As I've mentioned before, it has been working pretty well for me to run whenever the Lord tells me too. I know...weird...if you don't live that way. I'm ok with being weird.
But...
I have to share this in the interest of "keeping it real", something I believe I frequently mention here.
Saturday I had an amazing run. I went 4.25 miles, set some personal records and I felt like I could have probably kept running. I did take a walk break at the 3 mile mark, but I was OK with that. I actually did mostly to ensure I had a strong last mile. (I did feel like I could have kept going slowly without the walk break...which has its merits!)
I beamed all weekend long about that run. It was just that good.
Monday rolled around and I went for yet another run. This particular day, I was pretty amazed how things worked out. I woke up late, pumped, did some laundry, made Rebekah's lunch (I had forgotten the night before)...and still got out in time to run. Amazing really and a testament that the Lord is the keeper of our time...when we let Him.

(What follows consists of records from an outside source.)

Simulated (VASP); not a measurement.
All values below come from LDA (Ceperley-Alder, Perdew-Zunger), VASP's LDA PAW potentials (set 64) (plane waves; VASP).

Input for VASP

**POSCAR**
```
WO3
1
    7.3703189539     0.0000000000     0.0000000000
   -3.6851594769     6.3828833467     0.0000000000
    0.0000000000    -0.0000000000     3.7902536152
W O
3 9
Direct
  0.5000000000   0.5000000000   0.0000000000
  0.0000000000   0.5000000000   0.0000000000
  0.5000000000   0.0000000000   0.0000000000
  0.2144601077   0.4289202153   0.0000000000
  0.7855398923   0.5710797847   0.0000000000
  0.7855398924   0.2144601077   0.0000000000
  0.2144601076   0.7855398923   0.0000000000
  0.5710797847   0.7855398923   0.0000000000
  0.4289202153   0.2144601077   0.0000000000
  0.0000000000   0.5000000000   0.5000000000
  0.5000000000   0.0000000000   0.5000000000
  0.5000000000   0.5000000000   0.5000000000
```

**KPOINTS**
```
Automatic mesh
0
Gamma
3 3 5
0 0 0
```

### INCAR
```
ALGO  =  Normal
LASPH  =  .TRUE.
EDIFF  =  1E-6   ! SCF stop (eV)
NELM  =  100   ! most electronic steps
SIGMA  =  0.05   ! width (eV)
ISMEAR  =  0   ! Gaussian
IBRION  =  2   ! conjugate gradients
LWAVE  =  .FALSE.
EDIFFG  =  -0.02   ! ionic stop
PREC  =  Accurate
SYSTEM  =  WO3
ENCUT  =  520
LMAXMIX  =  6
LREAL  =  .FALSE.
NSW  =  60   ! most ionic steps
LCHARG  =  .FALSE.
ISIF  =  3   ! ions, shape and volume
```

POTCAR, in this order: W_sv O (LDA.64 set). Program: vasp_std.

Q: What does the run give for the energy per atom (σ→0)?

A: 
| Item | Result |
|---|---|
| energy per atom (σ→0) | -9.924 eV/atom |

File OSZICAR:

Wed rolled around and I didn't particularly feel like running. The Lord didn't tell me to go...or not go...so my defacto choice is normally to go. But because I didn't feel like going, I was fighting that choice. I knew deep in my heart it was the right thing to do. So I went. I got out there even a little earlier than normal.
And I ran.
It was a horrible run. My legs felt like led, it was dark the ENTIRE time (which I don't mind for the first 1/3-1/2 but after that I'm ready for at least the light to be peaking out!) and I simply wasn't "feeling" it. I pushed and pushed hard. I wanted to walk every step of the way. (Honestly - I may have if I felt like I had the time...but knowing I needed to get home and get ready for work pushed me along.) I hated this run fiercely. It has been awhile since I've had THAT bad (and hated) of a run.
I have been pondering this ever since. What makes a good run? And how fascinating that you can run in the same conditions, but emerge feeling great about one run and horrible about the other! Aren't feelings a funny thing?
And in case you haven't read it, you should check out Alexander and the Terrible, Horrible, No Good, Very Bad day...awesome book!